Christian Picciolini joined the white-power skinhead movement in 1987, when he was just 14 years old. With his friends, he started one of the first white-power hate bands in the country, White American Youth.
“The music was everything,” said Picciolini, who’s now 38. “It was the number one draw for me. It’s the number one weapon that neo-Nazis have to draw in young people. . . . It’s a propaganda tool.”
Picciolini left the movement after eight years, when his children were born. He’d decided that it was a “negative” influence and he didn’t want them exposed to those beliefs. He’s since co-founded Life After Hate, a nonprofit group that works to promote compassion and forgiveness.
The music “was violent, aggressive and inciting,” Picciolini said. “That’s sort of the M.O. It really hasn’t changed very much.”
White supremacist hate music, a small subculture of the white power movement, made its way into the spotlight this week because of Wade Michael Page, the Wisconsin man who shot and killed six people and wounded three at a Sikh temple in Milwaukee. Page was involved with multiple white power bands.
The music is akin to heavy metal and grunge punk, a loud, coarse type of rock with thunderous drumming, but with one major difference: The lyrics promote racism and violence against minorities. Skrewdriver, a popular white power band, sings: “Waiting in the lane way, waiting for the scum. Smash their yellow faces, kick their . . . bums. When they plee (sic) for mercy, we will show them none.”
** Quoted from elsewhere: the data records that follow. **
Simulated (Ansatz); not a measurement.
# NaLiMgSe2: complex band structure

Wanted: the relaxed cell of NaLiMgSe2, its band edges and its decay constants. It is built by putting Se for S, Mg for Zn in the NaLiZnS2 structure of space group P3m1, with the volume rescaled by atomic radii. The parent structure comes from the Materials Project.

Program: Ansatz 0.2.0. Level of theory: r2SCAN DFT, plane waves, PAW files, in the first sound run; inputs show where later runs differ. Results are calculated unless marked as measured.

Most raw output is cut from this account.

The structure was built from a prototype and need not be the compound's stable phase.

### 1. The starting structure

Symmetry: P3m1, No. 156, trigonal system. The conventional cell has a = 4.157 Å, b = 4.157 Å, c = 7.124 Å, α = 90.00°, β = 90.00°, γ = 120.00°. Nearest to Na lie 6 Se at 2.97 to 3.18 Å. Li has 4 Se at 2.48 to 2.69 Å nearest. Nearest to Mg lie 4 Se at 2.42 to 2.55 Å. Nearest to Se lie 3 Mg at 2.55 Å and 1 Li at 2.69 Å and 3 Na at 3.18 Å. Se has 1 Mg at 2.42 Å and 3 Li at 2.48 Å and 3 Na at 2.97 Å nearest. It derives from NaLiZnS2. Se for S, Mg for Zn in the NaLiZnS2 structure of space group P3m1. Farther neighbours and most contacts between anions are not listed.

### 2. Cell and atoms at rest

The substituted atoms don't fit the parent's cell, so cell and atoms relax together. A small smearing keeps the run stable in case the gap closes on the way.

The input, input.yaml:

Research has shown that hate music influences the way listeners treat the minority groups targeted in the songs. In a study by Heather LaMarre, an assistant professor of journalism and mass communication at the University of Minnesota, people who weren’t white supremacists who were exposed to hate music at low volume for as little as seven minutes treated minority groups differently from the way they did before they listened to it.
The effect would be even stronger for somebody who intentionally listened to the music repeatedly, she said.
“They’re getting confirmation that other people think and feel like them,” LaMarre said. “It reinforces their belief system. . . . For them it becomes a confirmation of their thoughts and feelings by solidifying them and making them stronger.”
Byron Calvert owns Tightrope Records, an Arizona record label that distributes the music and sells white power paraphernalia. Calvert, who’s in his 40s, has been involved with white power music since he was a teenager.
"You listen to what they’re singing about, and there’s nothing else like it. . . . It reinforces your beliefs,” he said.
Calvert said the music didn’t promote violence, but experts and civil rights advocates say hate crimes are strongly connected to the concerts. They’re a major part of the white power music subculture, in which skinheads can come together from across the world and bond over their shared hatred of minorities.
The concerts are violent, alcohol-fueled events, with “way too much testosterone,” Calvert said.
“You’re going to get drunk; you’re going to raise hell. There’s a good chance of someone getting the s--- kicked out of them.”
Playing onstage is an experience in itself, Picciolini said.
“It’s pretty intoxicating, because you wield a lot of power when you’re onstage,” he said. “You see what your music is doing to get these people excited. . . . You felt like you had these hundreds of people at your command and you could get them to do anything you wanted.”
Hate crimes frequently occur after the concerts.
“There has been a lot of violence connected to the white power music scene,” said Marilyn Mayo, a co-director of the Anti-Defamation League’s Center on Extremism. “Incidents happen after people get revved up at the concerts. It’s a chance for racist skinheads to network and meet each other. They get revved up and get drunk and commit hate crimes.”
After one concert Picciolini attended in the ‘90s, a dozen heavily intoxicated skinheads entered a low-income housing project across the street from the venue and began attacking and terrorizing its minority residents, he said.
The music is easy to find.
“The primary tool or medium used to get it out now is online radio stations,” said Hilary Shelton, the director of the NAACP’s Washington office and the organization’s senior vice president for policy and advocacy. “The music is aimed at young people to buy into racist ideology. . . . It’s hard to say at what point someone says something enough times that it becomes a reality.”
Mayo and Shelton said their organizations closely monitored hate bands and concerts to expose white supremacists and their ideology.
“They certainly have a First Amendment right to express their music and their views,” Mayo said. “But it’s a very violent subculture.”
Throwing up roadblocks against the bands and their music would only fire them up, Picciolini warned.
“It’s not going to go away,” he said. “No matter what the movement is, the minute you try to shut it down, their influence grows. You can’t try to shut it down. You just have to try and educate people not to belong.”